Recognition comes with responsibility. And till a few decades ago Indian jewellery industry needed someone serious to take on the role of imparting education and certifications. With the help of GIA and many other institutes, today, Indian jewellery industry is self sufficient in these categories and making the world take notice of the phenomenal produce. Read on the complete story written for the ‘Special India Report’ of the InColor magazine.
Regal jewelry has always been associated with India from the times of the Maharajas and Maharanis. These ornate beautiful pieces set with high-quality gemstones and diamonds are part of many international museums today.
But it was only in the last decade of 20th century, when India adapted technology and intricate machinery, that India started becoming a jewelry hub. Today, India is an important center for all things jewelry, from the cutting and polishing of diamonds and colored gemstones to manufacturing jewelry from the mass market to couture items. And with this evolution of the country’s gems and jewelry industry, came the requirement for gemstone and diamond grading labs and high-level education.
The Business of Certification
Sending diamonds and gemstones overseas for certification incurs costs and business delays. But, with global establishments like the GIA and IGI coming to India and setting up institutes in the country, securing grading certificates has become faster, less expensive and secure.
“The GIA’s mission is to ensure public trust and confidence in gems and jewelry,” says Nirupa Bhatt, Managing Director, GIA – India & Middle-East. “To achieve this, the GIA has established educational and grading facilities in important gem and jewelry centers and consumer markets globally. India is the largest diamond cutting center so, when the GIA decided to expand globally, India was one of the important locations to consider,” she added.
The extensive marketing campaigns led by the GIA regarding grading reports for diamonds and gemstones, as well as jewelry education, helped business at Indian laboratories and education centers that were already in operation – and even assisted new ones to mushroom in important cities like Delhi, Mumbai, Kolkata, Surat and Jaipur.
Although colored gemstones have been an integral part of Indian jewelry for centuries, the business was mostly based on trust and experience. Certification and education arrived with the turn of the millennium, but that was mostly for diamonds due to international generic promotion by De Beers and later, with its Forevermark brand.

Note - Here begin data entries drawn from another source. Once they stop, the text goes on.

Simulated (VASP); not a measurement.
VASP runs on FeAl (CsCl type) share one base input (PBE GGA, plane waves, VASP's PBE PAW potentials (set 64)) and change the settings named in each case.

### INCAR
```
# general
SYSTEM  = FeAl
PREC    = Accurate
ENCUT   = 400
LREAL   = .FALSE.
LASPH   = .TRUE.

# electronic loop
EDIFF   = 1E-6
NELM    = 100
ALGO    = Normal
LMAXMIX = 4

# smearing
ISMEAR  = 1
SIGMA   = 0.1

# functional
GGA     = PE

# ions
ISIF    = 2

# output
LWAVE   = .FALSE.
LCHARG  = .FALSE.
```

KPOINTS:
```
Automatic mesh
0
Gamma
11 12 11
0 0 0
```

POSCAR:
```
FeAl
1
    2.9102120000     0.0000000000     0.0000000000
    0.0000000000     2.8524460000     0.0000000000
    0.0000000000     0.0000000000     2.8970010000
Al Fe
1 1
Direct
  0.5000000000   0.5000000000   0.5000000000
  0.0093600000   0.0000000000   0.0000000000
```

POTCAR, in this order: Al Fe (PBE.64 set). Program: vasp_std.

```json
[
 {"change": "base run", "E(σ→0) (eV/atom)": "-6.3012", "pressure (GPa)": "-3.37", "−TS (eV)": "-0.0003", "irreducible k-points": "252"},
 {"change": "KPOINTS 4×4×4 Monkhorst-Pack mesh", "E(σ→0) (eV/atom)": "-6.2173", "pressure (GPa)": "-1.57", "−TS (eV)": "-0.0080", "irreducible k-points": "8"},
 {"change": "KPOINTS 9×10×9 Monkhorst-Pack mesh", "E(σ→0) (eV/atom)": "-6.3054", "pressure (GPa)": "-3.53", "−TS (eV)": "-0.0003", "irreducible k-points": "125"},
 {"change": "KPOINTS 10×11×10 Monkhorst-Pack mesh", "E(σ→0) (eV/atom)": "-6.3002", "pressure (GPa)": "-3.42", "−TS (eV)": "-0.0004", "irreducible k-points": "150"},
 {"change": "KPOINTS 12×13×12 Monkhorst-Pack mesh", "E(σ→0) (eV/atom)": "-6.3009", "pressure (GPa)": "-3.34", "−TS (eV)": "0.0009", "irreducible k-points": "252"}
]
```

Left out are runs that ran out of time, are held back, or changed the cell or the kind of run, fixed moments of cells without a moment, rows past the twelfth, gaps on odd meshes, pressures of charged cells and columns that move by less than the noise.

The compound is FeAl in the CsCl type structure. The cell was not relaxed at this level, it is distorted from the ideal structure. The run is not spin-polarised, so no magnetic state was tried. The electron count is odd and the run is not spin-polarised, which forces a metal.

It is only with the education imparted by companies such as GIA and Gemfields that colored gemstones received the limelight they deserved. Today, there are fully-fledged gemstone certification services available along with others such as personalized laser inscription. But it will still take some time for consumers to be educated about colored gemstone certification before they start enquiring about it.
For people looking to build a career in gems and jewelry, the GIA in the United States was the preferred destination. But when the IGI came to Mumbai in 1999 and the GIA in 2004, this dream became more accessible to Indian jewelers and young people wanting to enter the industry. The GIA has also actively partnered with various other Indian institutes to reach more cities and impart short-term courses.
“In the past five years, we have conducted classes in over 100 locations in India offering various courses ranging from one day to six months,” states the GIA’s Nirupa. “Furthermore, we offer free knowledge seminars at many trade and consumer shows across the country including tier II and tier III cities. From the manufacturing units of Surat and Coimbatore to the diamond houses of Mumbai, and from the retail hubs of Jaipur and Chennai to the luxury boutiques of New Delhi and Bengaluru, the GIA has helped shape and grow one of India’s leading export and consumer industries.”
India also has its own specialized gem labs and gemology and jewelry design institutes, with the oldest one being the Indian Institute of Gems and Jewellery (IIGJ – Mumbai & Jaipur) which was established in 1986. The list continues with the Indian Institute of Gemology (IIG- Delhi), the Indian Diamond Institute (IDI – Surat), the Gemological Institute of India (GII – Mumbai), the Gem Testing Laboratory (GTL – Jaipur) and many more. A few of these institutes are also affiliated with the Gem and Jewelry Export Promotion Council (GJEPC) of India.
A few Indian fashion and design colleges like the National Institute of Design (NID – Ahmedabad), the National Institute of Fashion Technology (NIFT- Pan India), the Pearl Academy (Jaipur), the Vogue Institute of Fashion Technology (Bengaluru), the Arch Academy of Design (Jaipur) and the SNDT Women’s University (Mumbai) have also started offering jewelry design courses with gemology as an integral part, for undergraduate and post-graduate students.
Four courses are mostly taught at the institutes: diamond grading, gemstone grading, jewelry design and jewelry manufacturing. Some of the other courses being provided are pearl grading, CAD/CAM and retail training, while among the latest are merchandising since the last decade has increasingly seen the growth of merchandising as a full-time job.
Meanwhile, many customers who are passionate about jewelry are interested in learning about the world of jewelry in order to make better decisions while buying; they usually choose short-term courses lasting one to two weeks.
Bhatt says that diamond and jewelry courses are more in demand, but gemstone courses are now increasingly becoming popular.
“Indian festive attire is very colorful, and colored gemstones offer perfect opportunities to enhance their celebrations,” Bhatt commented. “The GIA has trained over 15,000 professionals in India, and the demand to understand gemstones is increasing as news of production of synthetics and enhancement of gemstones with treatments rises,” she adds.
One very interesting fact that comes to forefront is that earlier most jewelers came into the business because of family lineage and learned skills on the job with their fathers. With the arrival of international institutes and better facilities at Indian institutes, the next generation of jewelers is eager to refine its knowledge at these colleges along with on-the-job learning. In addition, it has given opportunities to a whole new range of jewelers who are educated, talented, have fresh ideas and have build a career in gems and jewelry based on their passion and not the family business.